Support for Illumina's FASTQ file format

ckandoth opened this issue · 3 comments

Hello! Thanks so much for this tool. Before we do a pull-request, I wanted to ask if you are open to merging in code that adds support for Illumina's FASTQ file format described here. If you would prefer to implement this, that's fine too. But we will be happy to do a PR if you confirm that you can merge it in. We'd prefer not to fork.

Hi,

Can you clarify, are you specifically meaning the file naming convention, or do you mean the cassava style record headers?

@SIM:1:FCX:1:15:6329:1045:GATTACT+GTCTTAAC 1:N:0:ATCCGA

We're certainly willing to accept PRs. If you could add very small example file (10 records) to t/data along with tests confirming they behave as expected that would help speed acceptance. IIRC bwa can interpret the elements and add it to the resulting SAM reads (but it may need a flag).

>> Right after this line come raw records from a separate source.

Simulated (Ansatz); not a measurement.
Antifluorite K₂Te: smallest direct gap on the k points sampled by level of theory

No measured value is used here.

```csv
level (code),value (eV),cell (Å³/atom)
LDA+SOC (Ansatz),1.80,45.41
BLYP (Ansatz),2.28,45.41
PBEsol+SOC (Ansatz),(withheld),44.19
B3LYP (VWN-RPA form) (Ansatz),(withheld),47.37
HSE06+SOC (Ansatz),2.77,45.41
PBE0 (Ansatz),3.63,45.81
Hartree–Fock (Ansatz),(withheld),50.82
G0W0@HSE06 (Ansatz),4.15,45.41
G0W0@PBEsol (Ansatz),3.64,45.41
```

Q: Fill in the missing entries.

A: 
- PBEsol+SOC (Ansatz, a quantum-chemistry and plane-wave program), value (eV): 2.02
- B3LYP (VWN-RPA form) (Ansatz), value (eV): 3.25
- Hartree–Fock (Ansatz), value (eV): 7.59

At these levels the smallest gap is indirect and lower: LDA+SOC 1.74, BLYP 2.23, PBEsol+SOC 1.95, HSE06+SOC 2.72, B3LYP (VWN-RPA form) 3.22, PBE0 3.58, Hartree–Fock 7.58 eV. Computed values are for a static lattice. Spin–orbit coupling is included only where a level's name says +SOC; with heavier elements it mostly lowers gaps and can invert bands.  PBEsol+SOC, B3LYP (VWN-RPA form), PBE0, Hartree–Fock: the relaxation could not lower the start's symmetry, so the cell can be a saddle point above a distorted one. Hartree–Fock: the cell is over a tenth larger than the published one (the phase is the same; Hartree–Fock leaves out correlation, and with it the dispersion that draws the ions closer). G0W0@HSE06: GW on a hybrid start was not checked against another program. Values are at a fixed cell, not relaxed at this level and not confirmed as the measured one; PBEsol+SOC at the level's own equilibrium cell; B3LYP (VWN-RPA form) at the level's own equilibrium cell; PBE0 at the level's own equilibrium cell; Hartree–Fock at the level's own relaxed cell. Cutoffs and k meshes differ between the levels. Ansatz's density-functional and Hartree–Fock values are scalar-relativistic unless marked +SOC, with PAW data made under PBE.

Thanks! Yes, the file naming convention. Currently, there is a requirement here that the paired FASTQs end with _1 and _2. However, all our FASTQs follow the Illumina naming scheme that looks like this:

SampleName_S1_L001_R1_001.fastq.gz
SampleName_S1_L001_R2_001.fastq.gz

# For example:
T2-N_IGO_07008_BU_3_S19_R1_001.fastq.gz
T2-N_IGO_07008_BU_3_S19_R2_001.fastq.gz

A PR is now at #56. I'll close this issue.